Peer-reviewed paper by Miles Brundage, Shahar Avin, Jack Clark, Helen Toner, Peter Eckersley, Ben Garfinkel, Allan Dafoe, Paul Scharre, Thomas Zeitzoff, Bobby Filar, Hyrum Anderson, Heather Roff, Gregory C. Allen, Jacob Steinhardt, Carrick Flynn, Seán Ó hÉigeartaigh, SJ Beard, Haydn Belfield, Sebastian Farquhar, Clare Lyle, Rebecca Crootof, Owain Evans, Michael Page, Joanna Bryson, Roman Yampolskiy, Dario Amodei
The United Kingdom Government released its AI regulation: A pro-innovation approach white paper on Wednesday 29th March. Research from CSER and the Leverhulme Centre for the Future of Intelligence (LCFI) was cited in the report, including The Malicious Use of AI, which Shahar Avin, Haydn Belfield, Sean O hEigeartaigh and SJ Beard contributed to, and Why and how government should monitor AI development by CSER alumna Jess Whittlestone and coauthor Jack Clark.

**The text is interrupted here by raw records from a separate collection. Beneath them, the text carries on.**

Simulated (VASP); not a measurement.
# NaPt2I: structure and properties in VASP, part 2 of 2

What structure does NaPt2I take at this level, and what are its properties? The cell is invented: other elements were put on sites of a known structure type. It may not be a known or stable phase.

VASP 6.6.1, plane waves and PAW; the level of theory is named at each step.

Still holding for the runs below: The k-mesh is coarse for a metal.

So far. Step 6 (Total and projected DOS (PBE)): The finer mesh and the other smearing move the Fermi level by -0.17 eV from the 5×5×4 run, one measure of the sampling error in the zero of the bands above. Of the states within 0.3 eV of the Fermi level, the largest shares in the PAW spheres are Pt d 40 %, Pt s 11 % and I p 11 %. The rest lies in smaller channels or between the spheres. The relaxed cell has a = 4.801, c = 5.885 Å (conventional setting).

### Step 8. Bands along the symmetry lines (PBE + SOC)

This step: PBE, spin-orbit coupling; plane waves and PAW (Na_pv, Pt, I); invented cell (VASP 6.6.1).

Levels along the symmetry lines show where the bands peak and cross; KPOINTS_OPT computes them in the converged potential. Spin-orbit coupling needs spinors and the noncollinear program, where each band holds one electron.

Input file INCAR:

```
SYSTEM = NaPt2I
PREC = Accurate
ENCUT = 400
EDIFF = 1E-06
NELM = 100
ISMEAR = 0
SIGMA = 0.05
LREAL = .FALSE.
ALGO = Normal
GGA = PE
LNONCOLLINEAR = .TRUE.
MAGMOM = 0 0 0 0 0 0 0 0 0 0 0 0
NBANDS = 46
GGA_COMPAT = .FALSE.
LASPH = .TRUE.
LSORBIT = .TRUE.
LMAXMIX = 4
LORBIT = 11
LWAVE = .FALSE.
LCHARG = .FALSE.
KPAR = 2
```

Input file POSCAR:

The white paper describes an agile, sector-specific approach to AI governance, adhering to five principles: safety, security and robustness, appropriate transparency and explainability, fairness, accountability and governance, and contestability and redress. The sector-specific approach will be combined with a central function to “coordinate, monitor and adapt the framework as a whole”.
Several LCFI and CSER researchers commented on the white paper:
Governance of frontier AI models and evaluation of extreme risks
“An agile, iterative approach focusing on sector-specific applications makes sense for most AI applications. Foundations models in particular are showing remarkable advances, and their broad capabilities mean that they will affect many sectors and could pose a variety of risks. Each successive generation demonstrates surprising new capabilities with both positive and misuse potential, as well as persistent problems such as ‘hallucination’. It is appropriate that these AI systems be subject to ongoing monitoring and evaluation, under the central function. I was pleased to see that the government is considering steps such as monitoring compute use for training runs, and requirements for reporting for frontier models above a certain size,” commented Sean O hEigeartaigh, Director of the AI:FAR Programme, a joint initiative of LCFI and CSER.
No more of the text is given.